The iPhone 3G possesses sophisticated G.P.S. technology, and
Urbanspoon, a Seattle-based company that was founded two years ago, has
a special version of its regular search engine that takes advantage of
that technology. It identifies the 200 or so restaurants in its
database nearest to where you are. Then it tells you which are your
best bets.
We’d see about that.
Although we were testing Urbanspoon, which is restaurant-specific
and covers more than 50 cities with a razzmatazz all its own, some of
what we learned applies to other popular free Internet guides like
Citysearch, Menupages and Yelp.
All provide handy, valuable listings for restaurants in many cities,
broken down into categories like cuisine, neighborhood and price.
But their information can be frustratingly outdated, incomplete and subjective. Urbanspoon taught us that.

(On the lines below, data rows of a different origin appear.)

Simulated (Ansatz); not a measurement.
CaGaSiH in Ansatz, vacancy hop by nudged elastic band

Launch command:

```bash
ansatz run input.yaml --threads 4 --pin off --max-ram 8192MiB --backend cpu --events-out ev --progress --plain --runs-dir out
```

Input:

Owners of iPhones can download Urbanspoon free from the online
iPhone applications store. It works on old iPhones as well as the new
ones, though new models are supposed to do a better job of figuring out
precisely where you are, a process that can take anywhere from 30
seconds to several long minutes.
Urbanspoon has amusing graphics. When you shake the iPhone in the
manner of a Magic Eight Ball, its “accelerometer,” a motion sensor,
prompts three vertical columns to spin like those of a slot machine.
There’s a left column for neighborhood, a center column for cuisine
and a right column for price, signified by one to four dollar signs.
When the spinning columns come to rest, the name of the restaurant they
signify appears in big letters below them.
For someone using Urbanspoon in the West 50s, for example, those
columns might stop on Hell’s Kitchen, Thai and a single dollar sign.
Underneath those columns: Pam Real Thai Food.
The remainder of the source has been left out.